I have a inital dataframe:
df = pd.DataFrame({
'job': ['job1', None, None, 'job3', None, None, 'job4', None, None, None, 'job5', None, None, None, 'job6', None, None, None, None],
'name': ['n_j1', None, None, 'n_j3', None, None, 'n_j4', None, None, None, 'nj5', None, None, None, 'nj6', None, None, None, None],
'schedule': ['01', None, None, '06', None, None, '09', None, None, None, None, None, None, None, None, None, None, None, None],
'task_type': ['START', 'TA', 'END', 'START', 'TB', 'END', 'START', 'TB', 'TB', 'END', 'START', 'TA', 'TA', 'END', 'START', 'TA', 'TA', 'TA', 'END'],
'task': [None, 'task12', None, None, 'task31', None, None, 'task18', 'nt6', None, None, 'task3', 'task7', None, None, 'task19', 'task6', 'task88', None],
'task_name': [None, 'name_t12', None, None, 'name_t31', None, None, 'name_t18', 'n_t5', None, None, 'name_t33', 'n7', None, None, 'name_t19', 'n6', 'n88', None]
})
job name schedule task_type task task_name
0 job1 n_j1 01 START None None
1 None None None TA task12 name_t12
2 None None None END None None
3 job3 n_j3 06 START None None
4 None None None TB task31 name_t31
5 None None None END None None
6 job4 n_j4 09 START None None
7 None None None TB task18 name_t18
8 None None None TB nt6 n_t5
9 None None None END None None
10 job5 nj5 None START None None
11 None None None TA task3 name_t33
12 None None None TA task7 n7
13 None None None END None None
14 job6 nj6 None START None None
15 None None None TA task19 name_t19
16 None None None TA task6 n6
17 None None None TA task88 n88
18 None None None END None None
My expected result is:
job name schedule types tasks n_names
0 job1 n_j1 01 [TA] [task12] [name_t12]
1 job3 n_j3 06 [TB] [task31] [name_t31]
2 job4 n_j4 09 [TB, TB] [task18, nt6] [name_t18, n_t5]

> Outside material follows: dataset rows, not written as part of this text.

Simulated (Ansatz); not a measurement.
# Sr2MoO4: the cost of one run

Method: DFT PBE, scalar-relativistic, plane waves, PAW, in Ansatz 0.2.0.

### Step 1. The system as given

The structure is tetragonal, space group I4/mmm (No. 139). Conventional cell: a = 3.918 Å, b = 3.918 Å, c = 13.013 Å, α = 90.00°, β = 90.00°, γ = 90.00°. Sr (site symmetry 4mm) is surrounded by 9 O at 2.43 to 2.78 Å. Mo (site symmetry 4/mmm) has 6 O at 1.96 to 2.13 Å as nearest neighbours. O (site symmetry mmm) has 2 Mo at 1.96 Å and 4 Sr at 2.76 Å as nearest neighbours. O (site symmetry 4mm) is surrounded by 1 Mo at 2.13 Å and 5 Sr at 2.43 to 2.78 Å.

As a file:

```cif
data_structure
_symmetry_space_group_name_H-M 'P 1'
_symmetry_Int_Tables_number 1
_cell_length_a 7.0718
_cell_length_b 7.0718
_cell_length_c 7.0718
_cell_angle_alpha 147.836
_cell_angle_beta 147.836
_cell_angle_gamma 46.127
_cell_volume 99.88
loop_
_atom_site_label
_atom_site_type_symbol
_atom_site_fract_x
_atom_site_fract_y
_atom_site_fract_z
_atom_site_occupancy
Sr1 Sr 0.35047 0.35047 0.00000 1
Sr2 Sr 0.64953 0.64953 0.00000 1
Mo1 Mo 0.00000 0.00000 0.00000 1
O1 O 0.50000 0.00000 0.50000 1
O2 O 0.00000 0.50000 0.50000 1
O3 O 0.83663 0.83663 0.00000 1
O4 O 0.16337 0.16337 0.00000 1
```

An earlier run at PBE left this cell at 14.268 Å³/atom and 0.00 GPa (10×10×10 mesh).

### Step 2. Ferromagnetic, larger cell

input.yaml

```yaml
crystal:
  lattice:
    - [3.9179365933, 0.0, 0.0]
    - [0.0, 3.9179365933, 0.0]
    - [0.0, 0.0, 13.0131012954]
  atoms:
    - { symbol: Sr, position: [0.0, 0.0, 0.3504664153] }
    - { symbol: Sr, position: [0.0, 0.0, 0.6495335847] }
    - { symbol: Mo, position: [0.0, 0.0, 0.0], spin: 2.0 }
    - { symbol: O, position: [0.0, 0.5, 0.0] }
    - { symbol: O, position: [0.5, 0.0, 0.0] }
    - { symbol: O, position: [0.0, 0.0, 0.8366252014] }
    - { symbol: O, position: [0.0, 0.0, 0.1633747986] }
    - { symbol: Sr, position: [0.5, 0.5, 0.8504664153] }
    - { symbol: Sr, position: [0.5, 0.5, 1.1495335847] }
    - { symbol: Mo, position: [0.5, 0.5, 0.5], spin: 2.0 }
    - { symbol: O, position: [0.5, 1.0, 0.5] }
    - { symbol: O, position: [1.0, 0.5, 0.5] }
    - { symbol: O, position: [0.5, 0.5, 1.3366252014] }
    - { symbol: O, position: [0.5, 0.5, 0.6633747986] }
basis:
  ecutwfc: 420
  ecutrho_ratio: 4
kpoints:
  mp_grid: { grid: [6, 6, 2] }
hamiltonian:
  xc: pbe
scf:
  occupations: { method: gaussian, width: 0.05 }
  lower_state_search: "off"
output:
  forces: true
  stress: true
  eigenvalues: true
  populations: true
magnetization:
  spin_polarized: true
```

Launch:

3 job5 nj5 None [TA, TA] [task3, task7] [name_t33, n7]
4 job6 nj6 None [TA, TA, TA] [task19, task6, task88] [name_t19, n6, n88]
grouped by a job
with listed its tasks, where tasks are defined by task_type
between START and END
What I came up with so far:
handling None:
df[['job', 'name', 'schedule']] = df[['job', 'name', 'schedule']].fillna(method='ffill')
filtering rows for desired task types:
df[df['task_type'].isin(['TA', 'TB'])]
grouping the data:
df.groupby(['job', 'name', 'schedule']).apply(lambda x: [list(x['task_type']), list(x['task']), list(x['task_name'])]).apply(pd.Series).reset_index(names=['job', 'name', 'schedule'])
But the results is not what expect:
job name schedule 0 1 2
0 job1 n_j1 01 [TA] [task12] [name_t12]
1 job3 n_j3 06 [TB] [task31] [name_t31]
2 job4 n_j4 09 [TB, TB] [task18, nt6] [name_t18, n_t5]
3 job5 nj5 09 [TA, TA] [task3, task7] [name_t33, n7]
4 job6 nj6 09 [TA, TA, TA] [task19, task6, task88] [name_t19, n6, n88]
My question is how to get rid of schedule
values for job5
, job6
and name the lists more friendly.
There should by more elegant way of doing this, any help would be appreciated.
CodePudding user response:
Try:
x = df.groupby(df["job"].ffill()).agg(
lambda x: [v for v in x if v and v not in {"START", "END"}]
)
x["job"] = x["job"].str[0]
x["name"] = x["name"].str[0]
x["schedule"] = x["schedule"].str[0]
print(x.reset_index(drop=True))
Prints:
job name schedule task_type task task_name
0 job1 n_j1 01 [TA] [task12] [name_t12]
1 job3 n_j3 06 [TB] [task31] [name_t31]
2 job4 n_j4 09 [TB, TB] [task18, nt6] [name_t18, n_t5]
3 job5 nj5 NaN [TA, TA] [task3, task7] [name_t33, n7]
4 job6 nj6 NaN [TA, TA, TA] [task19, task6, task88] [name_t19, n6, n88]
CodePudding user response:
Here you go:
Do the following steps on your initial df
:
df[['job', 'name']] = df[['job', 'name']].fillna(method='ffill')
df = df.groupby(['job', 'name']).agg(lambda x: x.tolist()).applymap(lambda x: [i for i in x if i not in [None, 'START', 'END']])
# replace empty lists with None on schedule column
df['schedule'] = df['schedule'].apply(lambda x: None if x == [] else x)